Shirley Henderson is one of those "oh, that's whatsername" actresses who, since stepping up from TV’s Hamish Macbeth, has been popping up on the big screen as everything from Bridget Jones's best mate to Hogwarts' deceased toilet attendant Moaning Myrtle.
Looking half her age (she's 40) and with the voice of someone half that again, she finally gets a well-earned leading role as Kath, a quiet northern lass obsessed with her sister Annie who vanished two years previously.
Despair leads to a suicide attempt which in turn leads to counselling from the local vicar (Roshan Seth). As he tries to help her move on, Kath steals a CCTV recording from the police and takes it to a friend at the dockyard from whence it came.

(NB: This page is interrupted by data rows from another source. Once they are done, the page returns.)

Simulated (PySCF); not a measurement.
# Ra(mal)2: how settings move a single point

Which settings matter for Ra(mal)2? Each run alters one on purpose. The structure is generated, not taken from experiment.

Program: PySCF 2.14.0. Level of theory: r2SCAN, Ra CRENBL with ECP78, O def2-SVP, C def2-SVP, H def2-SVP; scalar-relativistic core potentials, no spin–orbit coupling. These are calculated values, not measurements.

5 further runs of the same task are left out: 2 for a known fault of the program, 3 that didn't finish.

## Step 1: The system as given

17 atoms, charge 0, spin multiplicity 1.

Through her obsessive investigation, she learns a lot about Annie and the men in her life. Kath is also convinced that Annie is trying to reach her through visions which can't be explained away rationally.
Shooting on digital video on Lancashire’s northern riviera creates a suitably bleak environment for writer/director Juliet McKoen's deliberately rough-edged first feature.
Seen from Kath's reality-skewed viewpoint, it is never clear where the film is going which works for a time but the ice of the story begins to looks thin from the halfway mark.
Instead of having Kath staring off into the middle distance with such monotonous regularity, McKoen could have explored more interesting ideas, like having an Asian clergyman in northern England.
She also gives no explanation as to why Kath would be so unaware of her sister's behaviour, given the smallness of the community and how close they were supposed to have been.
It was never going to be a satisfying fish-and-chip supper of a movie, but Frozen never offers more than cinematic crabsticks.